5 Signs That You're Being Financially Abused in a Relationship and What to Do Next
Reviewed by
CA Sunita Joshi · Chartered Accountant, CFP
Do you find yourself hiding receipts, feeling anxious every time you spend a small amount, or needing to ask permission for basic necessities? That heavy feeling in your chest when you look at your bank balance—the one you hide from your partner—is real. You aren't just 'bad with money'; you might be experiencing financial abuse. It’s a silent, invisible cage, but you have the power to slowly unlock the door. Let’s talk about it, sister to sister.
What You'll Need
- A private email account only you can access
- Copies of important documents (Aadhar, PAN, bank statements)
- A secret emergency savings fund (even if it's small)
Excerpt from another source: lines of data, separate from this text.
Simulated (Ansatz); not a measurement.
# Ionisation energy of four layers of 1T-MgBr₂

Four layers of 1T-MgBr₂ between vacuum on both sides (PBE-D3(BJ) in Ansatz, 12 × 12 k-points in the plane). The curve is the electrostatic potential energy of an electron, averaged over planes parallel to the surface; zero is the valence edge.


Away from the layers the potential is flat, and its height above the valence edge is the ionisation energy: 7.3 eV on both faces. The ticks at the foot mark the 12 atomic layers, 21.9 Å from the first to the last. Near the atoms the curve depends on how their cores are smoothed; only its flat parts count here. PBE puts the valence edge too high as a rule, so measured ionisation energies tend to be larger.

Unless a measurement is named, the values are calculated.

- A trusted friend or family member for support
- Patience and self-compassion
Recognize the Red Flags
Financial abuse isn't always obvious. Look for signs like: your partner controlling your salary, forcing you to account for every rupee, preventing you from working, or opening debts in your name without your consent. If you feel like your financial life is not your own, trust your gut.
Gather Your Important Documents
Start collecting digital or physical copies of your personal identification, bank statements, and tax papers. Store these in a safe place outside the house, like a trusted friend’s home or a password-protected cloud drive. Having these makes it easier to regain control later.
Have a specific question you can't ask anyone? Ask it anonymously. No name. No judgment.
Start a 'Freedom Fund'
Even if you are a homemaker, try to save small amounts from your daily grocery budget or personal gifts. Open a separate bank account in your name only, preferably at a bank your partner does not use. Every small amount you save is a step toward your autonomy.
Build a Support Network
Financial abuse thrives in isolation. Reach out to a friend or family member you trust. You don't have to tell everyone, but having one person who knows the truth can save your life. They can provide emotional support or even a place to stay if things get unsafe.
"Financial independence is not just about money; it is about having the freedom to choose your own future without fear."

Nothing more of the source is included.